Our Privacy Statement & Cookie Policy

By continuing to browse our site you agree to our use of cookies, revised Privacy Policy and Terms of Use. You can change your cookie settings through your browser.

I agree

Yangtze River Economic Belt to become a new growth engine in China's 15th Five-Year Plan period

China's 15th Five-Year Plan (2026-2030) places renewed emphasis on advancing regional coordinated development. Among the priorities outlined is the continued promotion of high-quality development of the Yangtze River Economic Belt, which accounts for nearly half of the country's total economic output.

January 5, 2026 marks the tenth anniversary of Chinese President Xi Jinping's first symposium on the development of the Yangtze River Economic Belt – an event widely regarded as a pivotal moment in reshaping the development approach along the river.

As China enters the new five-year planning period, the economic corridor – which has China's most dynamic urban clusters and the most developed industrial systems – is expected to serve not only as a major engine of economic growth, but also as a core testing ground for a development model that reconciles ecological protection with innovation-driven growth.

A fleet conducts routine water cleaning on the Yangtze River in the Badong County, central China's Hubei Province, April 12, 2021. /VCG
A fleet conducts routine water cleaning on the Yangtze River in the Badong County, central China's Hubei Province, April 12, 2021. /VCG

A fleet conducts routine water cleaning on the Yangtze River in the Badong County, central China's Hubei Province, April 12, 2021. /VCG

Four symposia provide top-level planning

Since 2016, Xi has chaired four high-level symposia on the Yangtze River Economic Belt, providing strategic guidance at key stages of its development.

At the first symposium, held in Chongqing on January 5, 2016, Xi stressed that the belt's development must adhere to the principle of ecological priority and green development. He underscored that restoring the river's ecological environment should take precedence, urging officials to pursue "big protection, not big development."

The Yangtze River basin is a critical ecological lifeline, holding 35 percent of China's water resources and serving as a backbone of national ecological security. The 2016 meeting marked a clear break from earlier growth models that favored rapid industrial expansion over environmental protection, and it formally elevated the development of the Yangtze River Economic Belt to a national strategy.

Later that year, China issued the Outline of the Development Plan for the Yangtze River Economic Belt, laying out a comprehensive framework that combined ecological protection, innovation-driven industrial upgrading, integrated transport development, and improved regional coordination.

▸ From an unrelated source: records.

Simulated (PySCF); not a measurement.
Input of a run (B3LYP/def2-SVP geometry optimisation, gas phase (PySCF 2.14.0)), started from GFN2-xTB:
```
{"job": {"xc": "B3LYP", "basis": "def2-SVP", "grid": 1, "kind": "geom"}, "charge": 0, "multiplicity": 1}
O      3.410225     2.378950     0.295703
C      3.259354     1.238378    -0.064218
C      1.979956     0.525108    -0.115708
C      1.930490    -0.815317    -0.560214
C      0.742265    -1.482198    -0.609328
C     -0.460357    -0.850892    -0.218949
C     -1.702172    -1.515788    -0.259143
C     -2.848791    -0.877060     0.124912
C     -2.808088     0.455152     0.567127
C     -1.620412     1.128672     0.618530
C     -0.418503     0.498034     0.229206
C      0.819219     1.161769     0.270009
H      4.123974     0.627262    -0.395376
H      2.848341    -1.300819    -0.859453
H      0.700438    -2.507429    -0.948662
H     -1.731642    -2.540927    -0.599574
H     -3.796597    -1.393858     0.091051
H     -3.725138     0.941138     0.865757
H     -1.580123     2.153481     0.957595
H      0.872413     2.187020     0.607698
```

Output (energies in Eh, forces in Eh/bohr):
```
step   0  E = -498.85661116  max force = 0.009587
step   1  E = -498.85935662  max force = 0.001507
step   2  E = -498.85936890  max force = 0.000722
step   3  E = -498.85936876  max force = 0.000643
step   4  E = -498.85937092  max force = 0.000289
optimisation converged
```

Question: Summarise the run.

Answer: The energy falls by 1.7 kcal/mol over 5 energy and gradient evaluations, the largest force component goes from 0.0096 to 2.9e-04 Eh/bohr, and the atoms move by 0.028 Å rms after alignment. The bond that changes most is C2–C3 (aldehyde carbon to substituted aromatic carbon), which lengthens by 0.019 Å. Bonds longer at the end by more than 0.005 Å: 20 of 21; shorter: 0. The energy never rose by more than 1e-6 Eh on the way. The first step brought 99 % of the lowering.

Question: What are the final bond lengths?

In subsequent symposiums held in Wuhan, Nanjing and Nanchang, Xi repeatedly reaffirmed the inseparable connection between environmental protection and high-quality development. At the most recent symposium, he emphasized the need to use scientific and technological innovation as a leading force, coordinating ecological conservation with economic and social progress to better support Chinese modernization.

A Yangtze finless porpoise, a national first-class protected species, observed along the Yangtze River in Yichang City, central China's Hubei Province, May 27, 2021. /VCG
A Yangtze finless porpoise, a national first-class protected species, observed along the Yangtze River in Yichang City, central China's Hubei Province, May 27, 2021. /VCG

A Yangtze finless porpoise, a national first-class protected species, observed along the Yangtze River in Yichang City, central China's Hubei Province, May 27, 2021. /VCG

Green development as the foundation

Over the past decade, China has introduced a series of policies and legal regulations covering pollution control, ecological restoration, biodiversity protection, and integrated river basin governance, transforming the concept of green development into a set of measurable outcomes along the Yangtze River.

In late 2018, China's central government launched the Yangtze River protection and restoration campaign, setting clear targets for water quality improvement. By the end of 2020, 96.7 percent of monitored sections in the basin had achieved good water quality, and the Yangtze River's mainstream reached Class II water quality along its entire length for the first time.

Institutional guarantees also followed. In 2021, China implemented a 10-year fishing ban across key waters of the river to restore aquatic ecosystems, and the Yangtze River Protection Law came into force the same year, providing a dedicated legal framework for river basin protection. Meanwhile, a comprehensive river and lake chief system was fully established along the Yangtze River, extending governance responsibilities down to the village level and embedding ecological protection into everyday administration.

The results are increasingly visible. According to official data, over the past decade, more than 1,300 illegal docks have been dismantled or rectified, more than 200,000 sewage outlets regulated, phosphorus pollution sharply reduced, and aquatic biodiversity steadily recovering. The population of the Yangtze finless porpoise – a flagship indicator species – has risen to 1,249, reflecting broader improvements in ecosystem health.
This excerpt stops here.